I think the anxiety my T was referring to was unconscious anxiety that could manifest in any number of ways; for me, it was as a kind of anxious confusion--the endless "but-what-if-should I-should I not" in my head. But it could just as easily manifest as self-loathing, humiliation, shame, anger, whatever.

By rephrasing the proposal as "If I want" all I had to do was tune into my sense of urgency or feeling of wanting, without the decision making, which was much more clear to me. Of course, my tendency was to hold myself back from contact, not to inundate my T with contact. So the consequence would look different depending upon the client's motivation.

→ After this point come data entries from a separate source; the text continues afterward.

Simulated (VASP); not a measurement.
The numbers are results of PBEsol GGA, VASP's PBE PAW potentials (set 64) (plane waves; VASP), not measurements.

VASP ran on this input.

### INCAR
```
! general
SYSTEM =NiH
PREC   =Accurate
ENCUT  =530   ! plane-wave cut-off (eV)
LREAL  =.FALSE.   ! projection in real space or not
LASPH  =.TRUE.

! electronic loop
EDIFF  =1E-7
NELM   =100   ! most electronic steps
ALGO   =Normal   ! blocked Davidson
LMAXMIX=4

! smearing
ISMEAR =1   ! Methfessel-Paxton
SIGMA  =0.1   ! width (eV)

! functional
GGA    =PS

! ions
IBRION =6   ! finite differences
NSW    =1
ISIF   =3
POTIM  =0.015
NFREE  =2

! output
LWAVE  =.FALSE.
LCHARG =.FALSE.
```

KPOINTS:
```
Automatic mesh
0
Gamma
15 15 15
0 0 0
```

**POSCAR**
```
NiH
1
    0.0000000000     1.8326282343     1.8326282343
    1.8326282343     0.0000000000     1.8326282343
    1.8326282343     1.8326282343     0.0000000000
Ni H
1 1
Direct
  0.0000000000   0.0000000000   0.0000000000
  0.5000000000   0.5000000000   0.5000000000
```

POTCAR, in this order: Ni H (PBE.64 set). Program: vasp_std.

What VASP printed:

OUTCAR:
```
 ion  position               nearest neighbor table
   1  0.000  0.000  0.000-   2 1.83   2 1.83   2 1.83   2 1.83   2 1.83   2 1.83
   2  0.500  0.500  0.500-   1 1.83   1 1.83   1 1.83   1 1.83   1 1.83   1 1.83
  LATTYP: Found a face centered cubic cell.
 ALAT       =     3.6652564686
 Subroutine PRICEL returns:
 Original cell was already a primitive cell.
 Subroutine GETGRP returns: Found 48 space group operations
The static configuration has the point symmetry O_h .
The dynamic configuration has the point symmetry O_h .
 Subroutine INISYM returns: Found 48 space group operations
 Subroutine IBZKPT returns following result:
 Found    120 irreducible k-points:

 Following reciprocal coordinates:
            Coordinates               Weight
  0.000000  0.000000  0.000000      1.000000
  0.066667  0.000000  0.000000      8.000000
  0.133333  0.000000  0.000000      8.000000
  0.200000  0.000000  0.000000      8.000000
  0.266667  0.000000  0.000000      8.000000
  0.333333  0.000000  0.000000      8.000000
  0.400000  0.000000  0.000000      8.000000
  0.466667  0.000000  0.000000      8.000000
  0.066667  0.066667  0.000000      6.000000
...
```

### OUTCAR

That's why, Asia, I was suggesting asking your T about a time-limited trial of just responding from your feeling of wanting contact because it seems like your tendency is to hold yourself back from contact. After the trial, you'd both reevaluate what would be best going forward. If there isn't a time limit to the trial, it could leave you still worried about her reaction as time passed: "sure it was ok yesterday, but what does that have to do with today? Today will be the day when she decides I'm too much!" And then you're back in the same quandary of decision-making. The unconscious anxiety and attachment/trust are all connected.

"Emotional Tylenol" is a good way to think about it: not surprisingly, I tended to treat painkillers the same way--"Do I really need this? Maybe I can wait..." Migraine meds never helped me because I couldn't make myself take them early enough in the process to work. Interestingly, I don't have that problem anymore because I can recognize and accept the need and so intervene and prevent the escalation, whether it's migraine, toothache, whatever.

As my T explained it, we aren't born knowing about wants vs needs. All we experience as infants is something doesn't feel good, caretaker appears, now we feel good. As we develop we start experiencing some of our not feeling good states not immediately remedied, ignored, or denied in due time (assuming good enough parents; without good enough parents, the not good feeling escalates into pain). As we grow cognitively, we experience less dependence, as we learn control over our not good feeling states: we don't need immediate rescuing; we can meet some of our own needs; we can manipulate our environments more competently. Observe the average 2 year old: pretty good at establishing boundaries!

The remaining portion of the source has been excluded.